How do we define emotion for a robot?

“Continuous dimensional emotion can help a robot capture the time dynamics of a speaker’s emotional state and accordingly adjust its manner of interaction and content in real time,” said Professor Masashi Unoki from Japan Advanced Institute of Science and Technology (JAIST), who works on speech recognition and processing.

Emotions such as happiness, sadness, and anger are well-understood by us but can be hard for robots to figure out.

Researchers want to give robots listening capacity

Essentially, they want to get the robot to understand “temporal modulation cues”, which capture the dynamics of dimensional emotions. Neural networks can then be employed to extract features from these cues that reflect this time dynamics.

However, due to the complexity and variety of auditory perception models, the feature extraction part turns out to be significantly difficult.

How did the researchers figure this out?

The researchers have proposed a novel feature called multi-resolution modulation-filtered cochleagram (MMCG), which combines four modulation-filtered cochleagrams (time-frequency representations of the input sound) at different resolutions to obtain the temporal and contextual modulation cues.

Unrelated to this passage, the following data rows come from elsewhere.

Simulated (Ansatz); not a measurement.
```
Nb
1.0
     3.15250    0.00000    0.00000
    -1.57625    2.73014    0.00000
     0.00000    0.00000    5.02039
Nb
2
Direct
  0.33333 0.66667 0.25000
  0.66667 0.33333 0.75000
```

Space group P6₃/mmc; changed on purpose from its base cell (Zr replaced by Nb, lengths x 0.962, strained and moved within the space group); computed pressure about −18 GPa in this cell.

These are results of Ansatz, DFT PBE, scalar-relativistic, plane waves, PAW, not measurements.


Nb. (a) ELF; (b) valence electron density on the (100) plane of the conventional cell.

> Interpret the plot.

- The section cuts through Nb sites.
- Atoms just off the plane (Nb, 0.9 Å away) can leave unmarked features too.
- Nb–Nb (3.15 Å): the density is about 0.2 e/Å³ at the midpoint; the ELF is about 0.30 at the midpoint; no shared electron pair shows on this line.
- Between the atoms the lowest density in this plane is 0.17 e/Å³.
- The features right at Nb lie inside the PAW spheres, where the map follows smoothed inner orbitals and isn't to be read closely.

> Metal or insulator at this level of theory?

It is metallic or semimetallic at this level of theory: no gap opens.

To account for the diversity of the cochleagrams, researchers designed a parallel neural network architecture called “long short-term memory” (LSTM), which modelled the time variations of multi-resolution signals from the cochleagrams and carried out extensive experiments on two datasets of spontaneous speech.

Robots with emotional intelligence, soon?

Professor Unoki further commented: “Our next goal is to analyze the robustness of environmental noise sources and investigate our feature for other tasks, such as categorical emotion recognition, speech separation, and voice activity detection.”